Joining the Club

Take Two’s latest piece of electronic gadgetry is an AIS transceiver. This broadcasts our name, position, course, and speed for others to see. We’ll appear on the navigational displays of vessels equipped to receive AIS and they’ll be notified if our courses converge. They’ll be able to hail us on the radio by name, or by “dialing” our number. There are even base stations that receive the AIS information and publish it on the internet.

For years, we’ve been content to only receive AIS data from others and had no interest in transmitting our own. Typically I prefer to be anonymous, but recent experiences have shown me a few reasons to transmit.

In August, we were off Cape Canaveral when a big thunderstorm rolled off the coast as two cruise ships left the port. Visibility was zero and our radar display was just a big green blob. Fifty knot gusts were kicking up a nasty chop, and our best option was to run with it. I would like to think that the ships could see us on radar, but if ours couldn’t see a cruise ship, how could I be sure that theirs could see a sailboat? It was too loud to call and ask. Knowing they could see us on AIS would have greatly reduced the stress of that situation.

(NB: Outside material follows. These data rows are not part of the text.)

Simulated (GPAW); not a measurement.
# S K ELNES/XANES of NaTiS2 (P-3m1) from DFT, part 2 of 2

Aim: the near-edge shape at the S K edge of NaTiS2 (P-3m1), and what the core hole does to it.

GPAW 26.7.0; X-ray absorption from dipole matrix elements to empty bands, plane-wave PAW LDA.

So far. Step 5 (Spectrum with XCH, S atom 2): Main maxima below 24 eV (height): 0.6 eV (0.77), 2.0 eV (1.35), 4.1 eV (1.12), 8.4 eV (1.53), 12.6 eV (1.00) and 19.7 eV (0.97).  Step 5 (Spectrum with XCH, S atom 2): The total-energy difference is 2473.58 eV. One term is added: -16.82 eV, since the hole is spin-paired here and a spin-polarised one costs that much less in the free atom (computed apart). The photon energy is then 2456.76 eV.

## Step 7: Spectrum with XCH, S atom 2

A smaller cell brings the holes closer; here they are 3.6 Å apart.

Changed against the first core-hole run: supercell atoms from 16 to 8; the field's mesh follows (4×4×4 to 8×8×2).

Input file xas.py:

When entering Chesapeake Bay in the middle of the night, we were hailed by Virginia Pilots as “sailing vessel approaching the north tunnel”. There was a ship behind us heading for the same tunnel crossing that we were, and Virginia Pilots wanted to make sure we saw it, and were not going to be in the way when it got there. It was a very pleasant exchange, and I was grateful for the call, but also somewhat chagrined that they felt it was necessary. Had we been transmitting, I think they would not have been concerned.

On our 5-day passage back from the Chesapeake, we were in the company of a boat named New Moon. We very rarely saw them, and then only as a light or a sail on the horizon. But because they were transmitting AIS we were aware of their presence. I actually found it comforting that they were there, experiencing the same conditions we were. Tanya called them once on a lonely night watch hundreds of miles from anywhere, and I think they were surprised to learn of our existence. The camaraderie we felt was totally one-sided.

Somewhere off Georgia, we were hailed by the US Navy with “sailing vessel in vicinity of 30 degrees 49 minutes north, 79 degrees 22 minutes west, this is Warship 59”. They had to repeat this several times before I figured out they were talking to us. The coordinates they were giving were not very close to our current position and it wasn’t immediately apparent if we were “in the vicinity”. I think the Navy receives AIS, but generally does not transmit for obvious reasons. If they had our AIS information, hopefully they would have hailed us by name. Incidentally, Warship 59 was clearing a box so they could play with their guns and wanted us out of the way.

Originally, I only saw AIS as information for my own navigational use (and entertainment). I wanted to see everyone else, but didn’t want anyone to see me. That position forced us to act defensively in every situation, and also denied others the use of our information. Now I see that there are advantages to transmitting, even if they don’t benefit us directly. Transmitting AIS data makes us part of a community, and in any community there is a give-and-take. We are giving up some anonymity, but the more vessels that transmit, the more it benefits the community as a whole. Eventually, some kind of EPIRB or AIS transponder will probably be mandated for anyone going offshore, but we’re choosing to transmit now voluntarily, despite the extra cost, in the interest of better navigational information for everybody.